Thursday, January 31, 2013

Total Immersion: Villa-Lobos

I've been writing about Villa-Lobos on the Internet for 19 years, and in that time I've seen a major shift in Villa's reputation. Here's an indication that the music of Villa-Lobos may be moving even closer to the mainstream. The Barbican Centre will be presenting Total Immersion: Villa-Lobos, an entire day of his music, with concerts by the BBC Singers, the Guildhall Music Ensemble, and the BBC Symphony Orchestra. One of the great things about the event is that some very important but rarely programmed works are featured, including Choros #08, Descobrimento do Brasil, and the choral version of Bachianas Brasileiras #9.

The climax of the day is Choros #10, which knocked the socks off Londoners when it was featured in the 2009 Last Night of the Proms. I'm already looking into travel arrangements for this special day!

Monday, January 28, 2013

Stefan Barcsay's Nocturnes

Here, a bit late, is my review of  Stefan Barcsay's excellent CD Nocturnes.

As Martin Wilkening states in his illuminating long liner-note essay, all of the pieces on Stefan Barcsay's Nocturnes relate in some way to the 19th century character pieces written for piano: by Chopin, Schumann, Debussy and others. The character piece in this tradition needs to do only one thing, but it's a very, very hard thing to do right. It must paint for the audience a picture. Writing music like this for guitar has advantages, for the five strings can evoke nearly as wide a range as the piano, and the guitar tradition brings with it built-in connections to the landscapes of Iberia and South America.

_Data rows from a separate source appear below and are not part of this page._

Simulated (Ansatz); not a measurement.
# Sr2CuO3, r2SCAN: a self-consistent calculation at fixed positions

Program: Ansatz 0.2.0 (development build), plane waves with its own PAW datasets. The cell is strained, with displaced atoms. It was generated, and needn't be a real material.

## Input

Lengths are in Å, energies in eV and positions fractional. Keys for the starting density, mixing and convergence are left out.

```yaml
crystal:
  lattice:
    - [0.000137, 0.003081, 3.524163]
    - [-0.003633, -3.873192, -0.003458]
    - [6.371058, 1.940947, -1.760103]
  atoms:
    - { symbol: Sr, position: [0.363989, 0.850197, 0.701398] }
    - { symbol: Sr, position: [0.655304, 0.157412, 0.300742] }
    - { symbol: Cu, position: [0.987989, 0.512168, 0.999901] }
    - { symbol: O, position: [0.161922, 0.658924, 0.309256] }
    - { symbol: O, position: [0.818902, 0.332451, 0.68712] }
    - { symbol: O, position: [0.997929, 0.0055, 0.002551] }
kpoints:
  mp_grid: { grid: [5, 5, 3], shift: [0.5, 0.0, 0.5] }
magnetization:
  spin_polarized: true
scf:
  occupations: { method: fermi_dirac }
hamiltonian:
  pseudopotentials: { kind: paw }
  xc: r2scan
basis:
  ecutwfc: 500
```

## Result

This disc of character pieces for guitar juxtaposes a series of works written in the late 20th century with the (arguably) greatest series of character pieces in the entire guitar repertoire, the five Villa-Lobos Preludes. The Villa-Lobos Preludes were written in 1940, and judging by their popularity in recital, in the recording studio and on YouTube, nearly every classical guitarist feels the need to master this 20 minutes of music.

Part of the appeal of this music is, I believe, the strikingly real pictures that Villa-Lobos paints in each prelude: a home-spun farmer from the poor, dry north-east of Brazil; a colourful small-time urban gangster; the abstract beauty of Bach; the mystical, eternal Amazonian Indian; and a street musician of Rio (a self-portrait, perhaps, from Villa's time as a teenage guitarist playing with the choros bands). It requires musical imagination as well as technical mastery to make this music come alive, and German guitarist Stefan Barcsay has both. This is a very satisfying series of Preludes which holds its own among the bewildering variety on disc.

What of the works by the four composers who were all born after Villa-Lobos wrote his preludes, but before Villa-Lobos died in 1959? Enjott Schneider who wrote his three Nocturnes for Barcsay, Dusan Bogdanovic, Richard Heller and Ross Edwards all provide a focus on the mysterious, with shifting harmonies that evoke landscapes lit or obscured by clouds passing in front of the moon. The most interesting of the pieces, Ross Edwards' second Blackwattle Caprice, Richard Heller's second Impromptu and Schneider's second Nocturne, add interest through insistent folk music rhythms. Each of these works perhaps owe as much to Villa's Etudes, which transform technical exercises into abstractly beautiful music, as they do to the pure story-telling of the Preludes. All are interesting and colourful, if not quite the works of towering genius that finish this marvellous CD.

This is very highly recommended.

Thursday, January 24, 2013

1940s Caricature of Villa-Lobos

An article from the Washington Times Herald of January 30, 1949. This is from the Gallica Digital Library; unfortunately, there's no higher resolution version available.

The caption reads "Batoneer From Brazil: Heitor Villa-Lobos, Brazil's leading composer, will be guest conductor of the National Symphony today in Constitution Hall. His program includes music inspired by the savage rhythms he has heard in Brazilian jungles."

It's hard to decipher all the text of the story by Glenn Dillard Gunn, but what I can make out is very interesting, in a gossipy way. Gunn visited Villa-Lobos in Rio in 1940, during Stokowski's visit. Meeting Villa-Lobos at his office, he noticed the composer was uncommunicative and edgy.

"Then I learned why he was nervous. He wanted to get to the Teatro Municipale, where Stokowski was rehearsing his new piano concerto. The pianist, a statuesque blonde named Tagliaferro, did not please him. Nor, seemingly, did Stokowski."

Tuesday, January 22, 2013

Villa-Lobos String Quartets on DVD

The recent DVD by the Radamés Gnattali Quartet of the complete Villa-Lobos String Quartets is a nominee for the 24th Brazilian Music Awards. Here is the 1st movement of the great 7th Quartet, taken from that set.

Another symphony disc from Karabtchevsky & OSESP

Coming soon: the eagerly-awaited next issue in the complete symphonies series from Naxos. Isaac Karabtchevsky conducts OSESP, the Sao Paulo State Symphony Orchestra, in the 3rd and 4th symphonies, both written in the year 1919.  The disc will be available at on February 26.


After the war, with such important orchestral works as Uirapuru and Amazonas under his belt, Villa-Lobos was ready to try out some more formal writing for large orchestra. In the 4th symphony especially his work on large canvasses began to pay off, though once the 1920s began he moved to a more modernist style, and shifted his focus to chamber and instrumental works. He wouldn't return to the symphony until the 2nd World War, with #6 in 1944.